Is the IRGC’s Military Doctrine Undergoing Real Change?
Sunday, December 30, 2018
The announcement by Iran’s Revolutionary Guard Corps, on December 22, 2018, of a change in its military doctrine during recent exercises in the Gulf region, to keep pace with numerous developments in the internal and external fronts, reflect the mounting threats facing Iran due to its aggressive policy. This new move, however, may not necessarily reflect an overall shift in doctrine, as much as a pivot towards adopting new tactics in the military strategy to be better able to confront these threats. Most importantly, it does not involve a development in the tenets of the traditional military doctrine, which is predicated on a central doctrinal pillar that is hard to change, amid the current regime. Moreover, the IRGC has always pursued aggressive policies, as evident in its roles in conflict zones, exacerbating them and hampering the efforts to reach a settlement.
Eight years ago, in 2010, leaders in Pasdaran came to a conclusion that the traditional missions it had conducted during the war with Iraq (1980-1988) could no longer correspond with the developments at the current stage. Hence, they called for restructuring the Pasdaran’s units, with the aim of expanding its activity and enhancing its ability, to better suited for implementing the policies of the Iranian regime at home and abroad.
That has been accompanied by numerous attempts to curtail the role of the regular army, on the belief that it does not have the capabilities to achieve the regime’s non-conventional goals, a vision that has existed since the overthrow of the Shah regime in 1979.
Yet, the actions taken at that time were more of a development rather than a change in the military doctrine of the IRGC. They involved a structural expansion to align with the existing military policies, due to the perceived threats to the internal front, amid the growing impact of of the reformists and their increasing influence within the regime’s institutions.

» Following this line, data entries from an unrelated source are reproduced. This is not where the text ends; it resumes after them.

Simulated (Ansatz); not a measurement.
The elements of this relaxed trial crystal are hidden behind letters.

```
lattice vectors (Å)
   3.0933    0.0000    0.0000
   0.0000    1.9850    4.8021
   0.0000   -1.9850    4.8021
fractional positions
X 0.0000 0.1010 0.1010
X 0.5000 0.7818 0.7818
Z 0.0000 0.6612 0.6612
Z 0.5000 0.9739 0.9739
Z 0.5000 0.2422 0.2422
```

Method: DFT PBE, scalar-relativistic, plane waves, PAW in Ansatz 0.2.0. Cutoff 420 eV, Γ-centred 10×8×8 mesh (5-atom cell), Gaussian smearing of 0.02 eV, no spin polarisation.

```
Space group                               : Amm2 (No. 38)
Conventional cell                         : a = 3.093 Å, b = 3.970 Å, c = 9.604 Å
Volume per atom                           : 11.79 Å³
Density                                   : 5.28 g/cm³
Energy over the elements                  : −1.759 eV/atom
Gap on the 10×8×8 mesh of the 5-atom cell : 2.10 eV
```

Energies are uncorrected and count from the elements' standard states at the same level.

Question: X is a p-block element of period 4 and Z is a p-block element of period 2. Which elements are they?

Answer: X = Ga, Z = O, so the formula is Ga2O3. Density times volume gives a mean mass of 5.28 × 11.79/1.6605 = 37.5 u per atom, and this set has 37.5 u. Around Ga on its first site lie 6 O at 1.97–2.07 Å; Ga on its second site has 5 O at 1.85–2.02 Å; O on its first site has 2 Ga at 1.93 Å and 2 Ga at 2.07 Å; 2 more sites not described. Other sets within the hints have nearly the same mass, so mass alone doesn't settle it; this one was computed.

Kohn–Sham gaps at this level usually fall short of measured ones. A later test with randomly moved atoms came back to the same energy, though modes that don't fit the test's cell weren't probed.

Later, things began to change more clearly, given the roles played by the IRGC at the external front, by directly engaging in conflicts rather than remotely managing them through the militias that it has formed and trained in Iraq, Syria and Yemen, as part of asymmetric confrontations.
The recent announcement highlights the repercussions of this engagement with the resurging threats to the home front, as the regime claims, and the growing need to strengthen the capabilities of the IRGC on that front, in the wake of the recent attacks against the military and security institutions.
It should be noted that the military exercises during which the announcement was made on the change of the military doctrine, on December 22, featured a broader role for the IRGC’s ground forces, not the regular army. This indicates that the Pasdaran still pursues the policy of escalation to confront the pressures on the county. In addition, it tested a medium-range ballistic missile at the beginning of the same month. A week later, the commander of the IRGC’s Aerospace Force, Brigadier General Amir Ali Hajizadeh, said that it was part of 40 to 50 tests, carried out throughout the year.
The statements made by the IRGC leaders during the recent exercises in the Arabian Gulf, in which they referred to a change in their military doctrine, show a considerable concern over the reversal of the gains Iran has made in conflict zones. This comes at a time when it needs to dedicate additional resources in the wake of the US withdrawal from Syria which, according to the Iranian point of view, requires sending more troops to fill the ensuing void that requires an increase in military spending on the Syrian front. This poses a significant challenge given the internal economic crisis and the international escalation, amid the renewed US sanctions. According to several Iranian reports, the latter have been instrumental in reducing the allocations for the armed forces in the initial budget presented by President Hassan Rouhani to the Islamic Consultative Assembly on December 25.
This development cannot be detached from a trend in Iran that views the “defensive approach”, in its traditional form, as incompatible with the continued policy of expansion abroad. Its advocates argue that the defensive approach has negative impacts on the IRGC’s ability to secure the home front, amid rising political tensions and security disturbances, aggravated by the US escalation, as evident in the arrival of the aircraft carrier, USS John C. Stennis, to the Gulf on December 22, the first since president Donald Trump declared the US withdrawal from the nuclear deal on May 8.
Moreover, these statements enhance the likelihood of Tehran attacking targets, it deems hostile, in the region, which would change the rules of conventional engagement with some powers. Such possible development carries high risks, given the regionals powers’ insistence on confronting the Iranian attempts to consolidate its influence in areas close to them. That determination was evident in the Israeli successive strikes against positions belonging to Iran, Hezbollah and the Syrian regime in Damascus and other parts of Syria. The most recent Israeli strikes targeted sites close to Damascus, including the international airport on December 26, followed by the Israeli Prime Minister Benjamin Netanyahu’s statement, in which he stressed that: “We will not abide an Iranian entrenchment in Syria” after the US decision to withdraw from there.
In short, there is a relative change in the nature of the functional role of the IRGC not in its general military doctrine, due to various factors that play a key role in setting limits on such change. These are not confined only to the internal developments but also the existing balance of power in the region.